The Snowman (2017) Netflix

July 7th, 2022
Author: Meredith Taylor

Dir: Tomas Alfredson | Cast: Michael Fassbender, Rebecca Ferguson, Val Kilmer, Chloë Sevigny, J.K. Simmons, Silvia Busuioc, Jamie Clayton | Horror Thriller | 119′

Tomas Alfredson’s first foray into thriller territory Let the Right One In was one of the most horrifying movies ever made and an instant cult classic. Sadly, The Snowman is horrifically bad. And not even star trio Michael Fassbender, Charlotte Gainsbourg or Toby Jones can do anything to save it.

Fans of ScandiNoir and the frosted pulpy fare of Norwegian crime writer Jo Nesbø will be the most disappointed by this screen adaptation of the seventh Harry Hole thriller, where a serial-killer’s calling card is a haunting snowman that appears near his crime scenes. For some reason Alfredson has chosen not one but three award-winning writers to fashion the sprawling fractured narrative – and it’s a real dog’s dinner. But they do keep one trick up their sleeve: the identity of the killer.

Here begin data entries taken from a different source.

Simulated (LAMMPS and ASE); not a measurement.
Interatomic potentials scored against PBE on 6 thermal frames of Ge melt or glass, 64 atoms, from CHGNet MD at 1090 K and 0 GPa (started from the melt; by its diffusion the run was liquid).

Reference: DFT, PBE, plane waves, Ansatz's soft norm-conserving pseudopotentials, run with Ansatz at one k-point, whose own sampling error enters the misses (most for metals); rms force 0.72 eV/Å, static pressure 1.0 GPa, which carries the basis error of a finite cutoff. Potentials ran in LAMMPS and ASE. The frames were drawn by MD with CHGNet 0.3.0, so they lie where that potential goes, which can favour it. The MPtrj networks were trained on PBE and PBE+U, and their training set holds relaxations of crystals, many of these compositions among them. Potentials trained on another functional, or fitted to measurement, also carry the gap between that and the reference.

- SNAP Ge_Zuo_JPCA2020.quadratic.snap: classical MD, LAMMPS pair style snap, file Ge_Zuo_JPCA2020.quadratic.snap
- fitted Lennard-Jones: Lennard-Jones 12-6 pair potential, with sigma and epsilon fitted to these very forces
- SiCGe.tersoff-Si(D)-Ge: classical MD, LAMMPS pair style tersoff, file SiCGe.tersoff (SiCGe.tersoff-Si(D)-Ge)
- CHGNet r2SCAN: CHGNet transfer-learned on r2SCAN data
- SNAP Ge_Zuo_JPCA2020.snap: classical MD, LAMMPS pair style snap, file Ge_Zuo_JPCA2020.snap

Fassbender plays the maverick dipsomaniac detective who looks miserable as sin and permanently on the verge of ‘flu for the duration. But before he limps onto the scene, a mother has gone missing in snowy Oslo, abducted in the dead of night and leaving her young daughter and nervous husband (James D’Arcy) in the dark, literally and metaphorically. According to the crime motivation backstory, a ‘mother’ serial killer is on the loose. A little boy has been orphaned when his distraught and suicidal mum drove her Volvo into a frozen lake. A series of gruesome jump cuts feature severed limbs bloodying the snow, we then cut to the starkly-lit Ikea clad interior of a child’s bedroom.

The framing is off kilter, not to mention the gaudy aesthetic and lighting. The sinister tropes of Let the Right One In have gone out, and instead of feeling tense, we feel appalled at the ludicrousness of it all. The female characters are either wearing grotesque wigs (Chloë Sevigny has one of the worst examples) or tarty clothing for no apparent reason: Rebecca Ferguson’s sidekick detective is forced to don thigh books, red lippy and black lace to seduce one of the suspects, Arve Støp (JK Simmons).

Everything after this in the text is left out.